Episode 25

The availability of technology skills between organizations can vary dramatically, and not all organizations can have dedicated technical staff. Regardless, staying technology relevant is a universal challenge no matter the size or sophistication of the organization. To make the most out of the resources available requires understanding their strengths and limitations, and how these resources interact with the rest of the organization.

What if the most technical person in the office handles all the technical stuff? Typically, these individuals are your spreadsheet wizards, printer fixers, VCR programmers, or the youngest employee. There are two elements at play here. The first is that an individual represents a culmination of their lived experience, the second is that a motivated individual can learn what they do not know. The most tech savvy individuals are likely the most curious and have learned technical skills while solving problems. Under the right conditions these individuals can thrive in a highly diverse problem-solving environment building solutions to support the organization. However, it is very easy to overwhelm them. Novel problems require learning before acting. Anyone who has tackled a messy spreadsheet problem, understands that the second time solving the problem goes significantly faster.

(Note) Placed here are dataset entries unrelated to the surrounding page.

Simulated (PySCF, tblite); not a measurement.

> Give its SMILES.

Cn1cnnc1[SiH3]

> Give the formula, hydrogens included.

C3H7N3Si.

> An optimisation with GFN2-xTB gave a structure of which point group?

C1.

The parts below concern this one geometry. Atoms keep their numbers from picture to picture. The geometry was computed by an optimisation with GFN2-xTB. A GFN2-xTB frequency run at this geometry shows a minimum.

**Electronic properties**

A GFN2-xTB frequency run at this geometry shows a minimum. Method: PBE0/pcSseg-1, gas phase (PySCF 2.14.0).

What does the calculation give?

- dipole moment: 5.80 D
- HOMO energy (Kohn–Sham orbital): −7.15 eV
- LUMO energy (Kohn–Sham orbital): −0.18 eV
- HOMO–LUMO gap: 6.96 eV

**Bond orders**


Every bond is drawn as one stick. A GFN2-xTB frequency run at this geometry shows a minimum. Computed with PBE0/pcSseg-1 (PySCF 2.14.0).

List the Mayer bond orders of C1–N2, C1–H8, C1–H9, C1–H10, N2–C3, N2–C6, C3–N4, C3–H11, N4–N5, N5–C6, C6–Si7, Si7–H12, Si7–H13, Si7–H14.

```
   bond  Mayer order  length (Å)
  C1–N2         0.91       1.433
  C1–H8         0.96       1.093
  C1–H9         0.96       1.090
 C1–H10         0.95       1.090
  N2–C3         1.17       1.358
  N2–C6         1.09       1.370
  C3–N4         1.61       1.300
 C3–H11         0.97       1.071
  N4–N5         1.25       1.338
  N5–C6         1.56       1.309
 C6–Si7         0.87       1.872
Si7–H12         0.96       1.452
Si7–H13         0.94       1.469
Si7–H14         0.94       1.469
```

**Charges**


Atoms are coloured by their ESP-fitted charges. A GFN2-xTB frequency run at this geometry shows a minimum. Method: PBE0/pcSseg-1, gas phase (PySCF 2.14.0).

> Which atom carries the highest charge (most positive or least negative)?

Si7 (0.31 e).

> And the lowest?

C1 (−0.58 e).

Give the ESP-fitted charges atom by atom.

What happens when your organization has a single IT person? Compared to the previous example, this individual has formal technology training, whether as a developer or operator. Here expectations are different, as non-technical staff will have a common perception that a technology expert should know everything. With the higher expectations, it is very easy to overwhelm these individuals into a state where all their time is devoted to firefighting. When an organization’s technical needs remain in a “keep the lights on” mentality for too long, the culture will eventually begin to accept that the situation must be the norm, preventing opportunities for innovation. As a single individual they have a significantly smaller support network to call upon. Likewise, it is very difficult to integrate a single individual into many departments of an organization. Therefore, it is difficult to prevent building a silo between the technology stack and the rest of the organization.

programming

For larger organizations, it is possible to have an entire IT team or department. An IT team is a of a mix of competencies from development, network, server, and security specialists. The dominant difference between the single individual and team is the creation of an alignment and coordination challenge. A single individual can easily self-prioritize as dependencies are singular. With a team, the breadth of lived experience is broader providing individuals within the team a larger support network. Likewise, with specialized training, there is a greater availability of competencies to call upon for problem solving. However, much like the challenges with the single IT individual, it is possible to bog down a team into a perpetual state of fire fighting. What compounds the challenge is the extra requirements for communication and knowledge sharing. Adding more resources will likely not increase productivity if the IT department reaches a critical state.

Thankfully, regardless of which situation your organization is in, there are some universal truths to technology management that can dramatically improve productivity and agility. Channelling learning from the manufacturing sector, it is very important to keep the amount of work in process to a minimum. Make work in process visible to everyone in the organization. If non-technical staff are aware of active projects, there will be greater visibility and appreciation for the work IT staff perform. Likewise, smaller batch sizes allow for greater production throughput as downstream problems can be identified earlier and have a smaller impact on system productivity. For technology projects it is important to make releases to production far more frequent with small changes. Fostering networks for feedback, organizational learning, and experimentation are critical to staying technology relevant. The worst thing that can be done is walling off your technology team and limiting feedback to only when there are big bang changes. Big bang deployments are intense, highly failure prone, and likely feedback is retrospective and unconstructive. Make work visible, keep jobs small and frequent, and talk to each other.